26th August 2007 : It is a birthday.
Quite recently Mr Creighton whispered to me that he thought perhaps it was time I wrote another entry for the site. I curtly informed him that he had not yet finished informing the public about my CD-trees. Suddenly he was screaming something about how it was his birthday, and he wasn’t going to write about my godamn horror-trees on his own birthday… Well
Gently, I pointed out that it was MY birthday in two days, and that I wouldn’t be writing anything for the stupid internet on my birthday either. He then slyly demanded he be allowed to post “A Birthday Message” on the site. Obviously I am reluctant to expose you to Mr Creighton’s maudlin birthday ramblings, but in the spirit of compromise with an old friend I am going to post a piece most dear to my heart, which he wrote a while ago and eventually led to the song, “Doomsday Piano”. Eerily it also sketches a picture of a typical birthday with Mr Creighton – or any day for that matter. I think. It was called “Ben”, but Ben is a dog and not a rat in this one. And there is a bathysphere,… possibly purchased by Ben.
Ben
We lived in a house by the lake that winter
Benjamin the dog and I.
My wife had left me.
The wind shook the walls,
Curled in, slammed doors.
The world’s hollow throat that roared
The emptiness of everything.
It was too Godamn noisy
I explained to Ben
The wicked wind hissed at me
As I moved us into the cellar
Where we would be happier
I explained to Ben
Outside the world flung razors of ice
From the drooping branches of trees
Shredding everything in their
Howling path
We were safer down here
But at night a sweating hulk shook the walls
And bellowed the ugly business of the world
Was it Ben or I that bought the Bathysphere?

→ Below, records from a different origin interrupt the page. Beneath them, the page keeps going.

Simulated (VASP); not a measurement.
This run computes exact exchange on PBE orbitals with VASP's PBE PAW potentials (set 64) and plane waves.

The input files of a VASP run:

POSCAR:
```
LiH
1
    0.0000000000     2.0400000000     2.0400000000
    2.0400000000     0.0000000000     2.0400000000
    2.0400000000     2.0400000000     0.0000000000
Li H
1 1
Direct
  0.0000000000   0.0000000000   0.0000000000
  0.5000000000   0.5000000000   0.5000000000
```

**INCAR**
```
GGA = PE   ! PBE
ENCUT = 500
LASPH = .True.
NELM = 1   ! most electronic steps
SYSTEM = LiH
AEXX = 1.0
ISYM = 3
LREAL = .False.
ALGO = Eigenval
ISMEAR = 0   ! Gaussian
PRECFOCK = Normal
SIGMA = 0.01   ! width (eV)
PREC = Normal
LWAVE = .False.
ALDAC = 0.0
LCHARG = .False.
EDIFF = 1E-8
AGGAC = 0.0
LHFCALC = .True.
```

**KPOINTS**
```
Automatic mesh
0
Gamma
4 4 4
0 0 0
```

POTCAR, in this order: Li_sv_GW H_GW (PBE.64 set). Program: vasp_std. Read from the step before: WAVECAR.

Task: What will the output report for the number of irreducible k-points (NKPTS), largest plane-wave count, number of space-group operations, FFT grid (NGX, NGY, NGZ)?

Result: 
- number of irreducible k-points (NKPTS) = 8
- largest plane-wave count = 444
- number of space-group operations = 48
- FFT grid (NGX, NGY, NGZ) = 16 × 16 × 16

It arrived one day, and panicking we rolled it
To the sucking edge of the lake
Ben was barking, the sky was grey
I rowed us out to the middle of the lake
Taking Ben in my arms, I boarded the sphere
And sank us to the bottom of the lake
Another fine mess, I said accusingly to Ben
But we were safe, at the bottom of the lake.
Happy birthday, Dan.

Wikipedia informs me that the etymology of Yggdrasil, the world-tree of Norse myth is generally held to be ygg “terrible” + drasil “steed”. This is commonly interpreted as a reference to the bleak nights Odin spent hanging from the tree. “Terrible horse”, or “horse of the hanged” are other variants.
Today I saw a very frightening tree. It was not the Tree of Knowledge of Good and Evil, and nor was it Yggdrasil, the world-tree of Norse myth. In fact, it was a leafless and not particularly attractive peach-tree, though for those of us who muck about with the arts it possessed the existential terror of the aforementioned and more famous trees.